I'm running Spark in a Jupyter notebook (using the jupyter-scala kernel). I have a dataframe with columns of type String, and I want a new dataframe with these values as type Int. I've tried all the answers from this post:
How to change column types in Spark SQL's DataFrame?.
But I keep getting an error:
org.apache.spark.SparkException: Job aborted due to stage failure
In particular, I am getting this error message:
org.codehaus.commons.compiler.CompileException: File 'generated.java', Line 43, Column 44: Decimal
So I went and looked at line 43:
/* 043 */ Decimal tmpDecimal6 = Decimal.apply(new java.math.BigDecimal(primitive5.toString()));
So far nothing that I've tried has worked.
Here is a simple example:
val dF = sqlContext.load("com.databricks.spark.csv", Map("path" -> "../P80001571-ALL.csv", "header" -> "true"))

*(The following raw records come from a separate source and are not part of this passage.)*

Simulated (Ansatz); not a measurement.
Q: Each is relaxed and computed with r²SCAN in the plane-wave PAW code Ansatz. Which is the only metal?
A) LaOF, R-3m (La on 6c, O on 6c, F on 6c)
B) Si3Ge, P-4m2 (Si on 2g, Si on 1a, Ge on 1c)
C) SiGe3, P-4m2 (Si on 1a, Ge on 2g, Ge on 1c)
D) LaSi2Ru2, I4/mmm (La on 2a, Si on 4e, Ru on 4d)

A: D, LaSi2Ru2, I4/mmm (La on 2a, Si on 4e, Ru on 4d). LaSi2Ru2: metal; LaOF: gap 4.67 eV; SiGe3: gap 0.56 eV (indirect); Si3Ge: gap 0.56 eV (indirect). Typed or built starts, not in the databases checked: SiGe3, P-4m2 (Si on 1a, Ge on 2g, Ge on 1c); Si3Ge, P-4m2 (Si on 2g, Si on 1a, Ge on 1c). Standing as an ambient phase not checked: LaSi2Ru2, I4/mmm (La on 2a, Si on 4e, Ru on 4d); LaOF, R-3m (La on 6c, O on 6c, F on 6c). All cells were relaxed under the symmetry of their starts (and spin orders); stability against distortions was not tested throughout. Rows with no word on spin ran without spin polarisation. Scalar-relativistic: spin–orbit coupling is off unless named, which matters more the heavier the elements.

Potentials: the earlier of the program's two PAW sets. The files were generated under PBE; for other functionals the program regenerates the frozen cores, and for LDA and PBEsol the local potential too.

val dF2 = castColumnTo( dF, "contbr_zip", IntegerType )
dF2.show
val dF = sqlContext.load("com.databricks.spark.csv", Map("path" ->
where castColumnTo is defined as suggested by Martin Senne in the post mentioned above:
object DFHelper
def castColumnTo( df: DataFrame, cn: String, tpe: DataType ) : DataFrame = {
df.withColumn( cn, df(cn).cast(tpe) )
}
}
This is the error:
org.apache.spark.SparkException: Job aborted due to stage failure: Task 0 in stage 3.0 failed 1 times, most recent failure: Lost task 0.0 in stage 3.0 (TID 3, localhost): java.util.concurrent.ExecutionException: java.lang.Exception: failed to compile: org.codehaus.commons.compiler.CompileException: File 'generated.java', Line 97, Column 45: Decimal
Line 97 looks like this:
Decimal tmpDecimal18 = Decimal.apply(new java.math.BigDecimal(primitive17.toString()));